Foreignness and "The Other" are uber-complex themes in Jane Eyre. The novel depends heavily on the relationship between England, at the center, and a variety of other places and groups: colonial holdings, continental nations, missionary outposts, and even Asian stereotypes.
England and Englishness are both strengthened and threatened by each of these factors, and the ability to move between the foreign and the domestic is an opportunity for financial and personal gain—but also a chance for contamination, threats, fear, or prejudice. Even characters who seem to be at the very center of England and the very center of the novel can easily be made to seem foreign and out of place.
Questions About Foreignness and "The Other"
There are a lot of different countries outside England that play important roles in Jane Eyre, especially France, India, and Jamaica. What is the novel’s tone or attitude toward each of these places? What do they represent or get stereotyped as representing?
How can we, as twenty-first-century readers, think critically and productively about the racism and prejudice that are obvious in a nineteenth-century novel like Jane Eyre? Is it enough to say that historical context explains these attitudes, or do we need to delve deeper into them to understand how they work?
How does Bertha’s Creole heritage relate to other aspects of her characterization?

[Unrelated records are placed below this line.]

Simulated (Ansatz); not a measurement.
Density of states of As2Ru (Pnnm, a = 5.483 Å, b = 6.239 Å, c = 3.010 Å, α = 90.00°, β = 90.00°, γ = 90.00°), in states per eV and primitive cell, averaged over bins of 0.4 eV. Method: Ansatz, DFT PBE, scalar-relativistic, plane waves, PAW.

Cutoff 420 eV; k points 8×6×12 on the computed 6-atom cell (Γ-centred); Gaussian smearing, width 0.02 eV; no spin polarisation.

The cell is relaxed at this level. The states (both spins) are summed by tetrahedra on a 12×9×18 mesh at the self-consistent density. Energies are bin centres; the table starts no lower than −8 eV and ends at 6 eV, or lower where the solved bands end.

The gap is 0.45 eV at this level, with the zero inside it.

How would the novel be different if Bertha were a white Englishwoman or if Jane were Creole?
Does Jane herself get "othered" in the context of Jane Eyre? In what settings does she seem like an outsider or a foreigner?
Chew on This
Bertha Mason embodies all the things that threaten the landed Victorian gentry: feminine sexuality, racial otherness, irrational behavior, and overseas wealth.
Jane’s outsider status at Gateshead is similar to Bertha’s outsider status at Thornfield.